By AUDREY STREB
Investors have been pivoting away from the green energy industry since President Donald Trump won the 2024 election, according to data from BloombergNEF.
Green energy investments were down 36% — $20.5 billion — in the first half of 2025 as compared to the second half of 2024, according to BloombergNEF. While former President Joe Biden pushed for green energy technology through billions in government subsidies, loans and grants, the Trump administration has cracked down on intermittent energy sources like wind and solar and favored reliable energy sources like nuclear, coal, oil and gas.
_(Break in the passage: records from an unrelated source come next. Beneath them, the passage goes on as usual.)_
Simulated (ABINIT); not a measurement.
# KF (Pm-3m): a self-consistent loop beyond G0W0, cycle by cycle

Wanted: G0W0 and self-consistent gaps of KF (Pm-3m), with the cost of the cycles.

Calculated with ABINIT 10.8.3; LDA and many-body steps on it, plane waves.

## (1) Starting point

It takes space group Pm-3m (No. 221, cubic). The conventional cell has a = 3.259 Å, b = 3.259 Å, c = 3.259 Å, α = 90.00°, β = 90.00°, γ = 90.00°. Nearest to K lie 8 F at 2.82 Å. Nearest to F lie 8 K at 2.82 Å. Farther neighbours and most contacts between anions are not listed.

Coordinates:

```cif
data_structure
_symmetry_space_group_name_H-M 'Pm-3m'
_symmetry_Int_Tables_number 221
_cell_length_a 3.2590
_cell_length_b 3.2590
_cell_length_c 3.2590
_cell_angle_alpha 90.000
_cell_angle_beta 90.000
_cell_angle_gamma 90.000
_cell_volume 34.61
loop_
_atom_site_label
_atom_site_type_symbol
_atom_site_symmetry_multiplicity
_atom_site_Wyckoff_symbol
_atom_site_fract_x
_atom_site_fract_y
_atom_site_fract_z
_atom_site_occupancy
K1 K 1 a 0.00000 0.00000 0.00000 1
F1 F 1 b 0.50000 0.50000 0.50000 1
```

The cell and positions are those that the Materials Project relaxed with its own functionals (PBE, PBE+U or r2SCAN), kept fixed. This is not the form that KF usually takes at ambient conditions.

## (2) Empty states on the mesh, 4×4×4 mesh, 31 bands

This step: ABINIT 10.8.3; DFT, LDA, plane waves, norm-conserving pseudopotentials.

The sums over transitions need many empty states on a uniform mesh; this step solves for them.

“Investors aren’t fleeing renewables because of Trump, they’re fleeing because the free ride is over. For years, the industry survived on mandates, subsidies, and regulatory favoritism while delivering unreliable power at inflated costs,” Jason Isaac, CEO of the American Energy Institute, told the Daily Caller News Foundation. “Trump is simply restoring market fairness and ending the climate cartel’s grip on energy policy. If renewables can’t compete without billions in taxpayer handouts, that’s not a market, it’s a racket.” (RELATED: Billions In Green Projects Up In Smoke As Trump, GOP Slice Up Dems’ Climate Largesse)
America has subsidized expensive, intermittent, and hazardous wind projects for over 30 years.
Under @POTUS, we are investing in RELIABLE energy sources that actually support our electrical grid!
— Secretary Doug Burgum (@SecretaryBurgum) August 24, 2025
Though green energy investments have grown globally, investors are drawing back in the U.S. due to the shifting political landscape, the firm stated. Developers rushed to lock in eligibility for green energy tax credits as part of Biden’s Inflation Reduction Act (IRA) at the end of 2024, according to BloombergNEF.
Trump campaigned against Biden’s climate agenda and push for green energy technology that he’s dubbed “the green new scam.” Now the One Big Beautiful Bill Act is phasing the tax credits out and Trump has moved to yank federal support for the wind and solar industry and railed against the green energy technology on numerous occasions, though the administration claims it is taking a realistic approach to the energy resources.
“What we’re doing is not ending renewables,” Energy Secretary Chris Wright told Politico on Aug. 19. “The previous administration thought wind, solar and batteries were going to power the world. They’re not going to power the world. So, you just got to look at them in a more realistic context.”
Trump has moved to halt several wind projects in the past several weeks, all while carving out more opportunities for oil and gas leasing on federal waters that Biden had severely minimized.
“Mirroring what Presidents Obama and Biden did to the fossil fuel industry, President Trump is using the regulatory process to make it more uncertain and difficult for investors in wind projects to earn financial returns. Congress couldn’t kill off the Green New Scam in the One Big Beautiful Bill Act, so President Trump is doing it on his own administratively,” Steve Milloy, senior fellow at the Energy & Environment Legal Institute told the DCNF. “This is perfectly fine as investor in the context of a wind project is just a euphemism for subsidy seeker.”